No the required window doesn’t need to be in the same exact room. For example: Let’s say we want a family room sliding glass door or window to provide the required light and ventilation for both the family room and the kitchen. When a window or door in one room will provide light and ventilation to another room then the area of both rooms must be calculated together as one and the window or door must qualify for the entire area. But, there is just one tiny, little hitch. There must be a big opening between the two rooms. And it can’t be just a door way. The opening between the two rooms must equal at least 50 percent of the area of the wall space that separates the rooms. In other words, if the separating wall is 8 feet high and 11 feet long (88 square feet), then the opening in the wall must be at least 44 square feet. Now you see why architects get so much money. Enough confusing stuff! If you have a question simply bring the details to your local building department and ask what you can do – before you spend the money doing it wrong.
Light also has something to do with how a room feels. Giant windows bring the outside inside. They give a room a feeling of greatness – as big as the all outdoors. Inside colors are warmed up by outside light and make the room feel homier. Ever get locked in a closet when you were a kid? How would you like it if all of the rooms in your home were like that? If you are a sadist – don’t answer that question.
The texture of fabrics and wood in the home are enhanced by natural light – especially wall texture. Natural light enhances the entire home – color and texture definitely are affected.

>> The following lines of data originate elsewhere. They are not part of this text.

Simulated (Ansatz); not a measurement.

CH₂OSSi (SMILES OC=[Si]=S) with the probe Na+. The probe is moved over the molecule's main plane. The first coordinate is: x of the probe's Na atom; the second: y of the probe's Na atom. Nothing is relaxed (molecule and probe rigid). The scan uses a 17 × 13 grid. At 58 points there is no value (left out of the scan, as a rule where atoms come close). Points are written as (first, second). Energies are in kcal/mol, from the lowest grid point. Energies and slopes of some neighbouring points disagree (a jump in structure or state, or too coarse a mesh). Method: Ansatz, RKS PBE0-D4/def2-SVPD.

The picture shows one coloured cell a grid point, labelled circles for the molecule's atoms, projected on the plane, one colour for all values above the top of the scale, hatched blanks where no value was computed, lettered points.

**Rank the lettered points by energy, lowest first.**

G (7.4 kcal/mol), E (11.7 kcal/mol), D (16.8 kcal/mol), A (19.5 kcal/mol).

The bad side: When it comes to windows and glass doors providing light and ventilation, there are minimums. This is confused by the fact that when it comes to energy efficiency and glass there are maximums. That’s a whole other column. Suffice to say that when it comes to light and ventilation there are the minimums we have related, but when it comes to windows there are equally as many rules about maximum amounts allowed. Again, always check with your building department when planning any construction.